The churches of Christ Greet You (Romans )
A most popular tradition of religious men today is the so-called Sinner’s Prayer. The origin of this doctrine is not clear, but it is clear that this teaching has no Biblical authority whatsoever when applied to the alien sinner (Col. 3:17). We have all heard television evangelists ask the audience to say a prayer with them in order to call Jesus into their heart and be saved. Why is it that every time this prayer is uttered, it is never the same prayer? In fact, it varies greatly from false teacher to false teacher.
If you were in the town of Damascus two thousand years ago, and found yourself in the same room with Saul of Tarsus, what would you have heard uttered from his lips in prayer (Acts 9)? Saul prayed for three days (Acts 9:9, 11). Saul believed in Christ, calling Him Lord (Acts 9:6). If anyone could have been saved through the avenue of prayer, it would have been Saul. As we look to an account of his conversion in Acts 22, we will notice Saul was yet in his sins after three days of prayer. His sins "were not" washed or remitted until he obeyed the preaching of Ananias and was baptized (Acts 22:16).

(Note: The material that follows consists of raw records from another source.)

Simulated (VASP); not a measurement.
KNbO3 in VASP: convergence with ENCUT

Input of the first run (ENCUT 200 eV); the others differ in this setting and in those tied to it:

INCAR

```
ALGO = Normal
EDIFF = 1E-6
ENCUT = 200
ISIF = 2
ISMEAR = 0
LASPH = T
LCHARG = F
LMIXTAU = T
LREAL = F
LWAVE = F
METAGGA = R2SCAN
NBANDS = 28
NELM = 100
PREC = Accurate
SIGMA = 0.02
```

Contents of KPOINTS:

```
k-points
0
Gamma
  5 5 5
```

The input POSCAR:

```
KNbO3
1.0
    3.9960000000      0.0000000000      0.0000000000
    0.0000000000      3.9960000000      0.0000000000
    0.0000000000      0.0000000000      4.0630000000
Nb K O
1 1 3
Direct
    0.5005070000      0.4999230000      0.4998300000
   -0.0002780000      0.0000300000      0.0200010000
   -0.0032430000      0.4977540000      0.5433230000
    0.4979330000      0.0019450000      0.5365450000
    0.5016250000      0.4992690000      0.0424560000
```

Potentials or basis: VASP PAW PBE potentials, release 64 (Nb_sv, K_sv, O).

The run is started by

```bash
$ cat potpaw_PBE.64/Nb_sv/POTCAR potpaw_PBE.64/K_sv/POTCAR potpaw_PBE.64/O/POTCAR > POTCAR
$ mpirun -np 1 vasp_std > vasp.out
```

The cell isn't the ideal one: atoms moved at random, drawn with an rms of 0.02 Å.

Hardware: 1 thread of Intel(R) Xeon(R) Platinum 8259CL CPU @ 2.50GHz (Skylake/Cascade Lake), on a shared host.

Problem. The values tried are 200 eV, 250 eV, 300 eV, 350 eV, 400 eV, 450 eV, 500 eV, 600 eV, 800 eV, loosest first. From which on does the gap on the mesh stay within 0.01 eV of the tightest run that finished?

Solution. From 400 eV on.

On the day of Pentecost (Acts 2), Peter stood up with the eleven and proclaimed the words of the prophet Joel, “whosoever shall call upon the name of the Lord shall be saved." Did Joel reveal what must be done to call upon His name? NO! (Acts 2:16‑21). In God’s wisdom He waited until the right time to allow the apostles of Christ (Peter and the eleven) to revealed the meaning of Joel's prophetically recorded statements (Acts 2:22‑37). Under great distress and discomfort because of the preaching of this new revelation, some asked, "men and brethren what shall we do?" in reference to their sin and conduct (Acts 2:37). Did Peter say unto them "repent and pray"? NO! He commanded them to “repent and be baptized…for the remission of sins” (Acts 2:38).
This is in complete harmony with the words of Christ before He left this earth (Matt. 28:19‑20; Mark 16:15-16; Luke 24:47). Those on the day of Pentecost were saved because they gladly received the word and were baptized (Acts 2:41). Those that gladly receive (believe and obey – Heb. 5:8-9) the Gospel message are the recipients of God's grace (John 1:12; Rom. 1:16‑17; 5:1‑2; 6:1‑18; 1 Cor. 1:18, 21). One must be in Christ to be a partaker of His blessings (Eph. 1:3); one of those blessings is the power of prayer. The alien sinner will not be able to use prayer to get into Christ (John 9:31). The way into Christ is to be baptized into Him (Rom. 6:2‑6; Gal. 3:26‑27).